The report states, "In terms of [health-related] costs per user: tobacco-related health costs are over $800 per user, alcohol-related health costs are much lower at $165 per user, and cannabis-related health costs are the lowest at $20 per user." The study noted that "94 percent of social costs for cannabis are linked to [law] enforcement."
With this change in public opinion, the feds are beginning to play catch-up with the Biden administration’s Department of Health and Human Services recommending to the Drug Enforcement Administration that cannabis be moved from Schedule I to Schedule III under the Controlled Substances Act. If the DEA follows through on the recommendation (and the DEA doesn’t have to and may very well not) it will be the biggest change in federal drug policy in decades.
Although cannabis should not even be in the CSA (alcohol and tobacco are not listed in the CSA), schedule III puts it into the same classification as Tylenol with codeine. As much as that change is a major step in the right direction, rescheduling cannabis from 1 to 3 does not end criminalization. People can still be subject to criminal penalties for mere possession.
The move however would have a significant impact on the tax obligations of cannabis business owners as it removes cannabis from the IRS 280E tax provision which prohibits business owners from deducting business expenses from income derived from the “trafficking” of Schedule I or II substances.
No doubt there is politics involved in this move with the Biden administration hoping that this long overdue change in cannabis policy coinciding with the uptick in approval of cannabis use by millions of Americans may get young people and independents to the polls who will then vote Democratic.

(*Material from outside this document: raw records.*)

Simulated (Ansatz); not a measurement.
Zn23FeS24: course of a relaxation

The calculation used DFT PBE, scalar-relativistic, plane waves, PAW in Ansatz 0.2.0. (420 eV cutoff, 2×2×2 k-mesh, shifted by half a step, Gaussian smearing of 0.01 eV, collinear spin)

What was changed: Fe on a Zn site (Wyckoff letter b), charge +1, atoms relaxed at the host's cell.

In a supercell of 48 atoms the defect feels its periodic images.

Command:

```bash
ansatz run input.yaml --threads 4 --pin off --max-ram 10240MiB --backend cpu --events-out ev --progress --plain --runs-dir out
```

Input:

Politics aside, we continue to move in the right direction thanks to all the legalization measures that have been passed by the states. It has only been 11 years since Colorado and Washington passed America’s first cannabis legalization laws and only 7 years since the big one in 2016 was passed by California voters, but the momentum of change keeps increasing. With the feds beginning to finally back-off, the light at the end of the prohibition tunnel is growing brighter and coming closer.